Type to search

The tricky art of naming your new small business


The tricky art of naming your new small business


Recently my partner Steve was let go of his job working with QBuild, the Queensland Government’s building division, after five years. Rather than get down in the dumps, he decided to become the master of his own destiny by going out on his own, and offering his services as a qualified builder/handyman/maintenance guy. All I had to do was brand him and help him establish some basic marketing materials.

You’d think that given what I do (and have done), a task like this would be an absolute cinch. However, what I quickly discovered was that naming your business has become progressively harder over the years as domain names have been snapped up, and the business names register has gone national.

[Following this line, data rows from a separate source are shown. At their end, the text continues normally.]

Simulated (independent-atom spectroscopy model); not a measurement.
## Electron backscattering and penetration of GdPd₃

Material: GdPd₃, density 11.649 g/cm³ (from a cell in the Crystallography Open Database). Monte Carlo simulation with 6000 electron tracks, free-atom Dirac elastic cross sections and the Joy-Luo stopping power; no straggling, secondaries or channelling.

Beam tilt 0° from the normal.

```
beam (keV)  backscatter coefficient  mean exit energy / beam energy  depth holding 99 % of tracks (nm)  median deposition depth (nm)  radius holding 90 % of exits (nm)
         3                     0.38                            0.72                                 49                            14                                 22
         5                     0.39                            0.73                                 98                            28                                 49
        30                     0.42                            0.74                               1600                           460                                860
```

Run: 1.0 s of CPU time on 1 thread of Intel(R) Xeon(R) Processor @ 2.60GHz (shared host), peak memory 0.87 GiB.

Why using your own name is never a good idea

Steve’s first inclination was to state the bleeding obvious and call himself ‘SL Constructions’ – his initials with ‘Constructions’ tagged on at the end. Thankfully he listened to me when I duly pointed out that this was a bad idea because he would just be joining the armies of other builders out there with their initials + ‘constructions’ or ‘build’ thus making it difficult to differentiate himself from a branding perspective. I encouraged him rather to try and come up with something short, sharp and memorable. I also let him know going in this direction would make it difficult to build up any real value in the business in case one day he should choose to sell or retire (a very important consideration any new start-up should give some consideration to). After all, why would anyone want your name all over their new business?

The business name brainstorming phase

With this discussion out of the way it was time to brainstorm. We started by thinking of words that had some relevance to the building industry that we may be able to use in some shape or form.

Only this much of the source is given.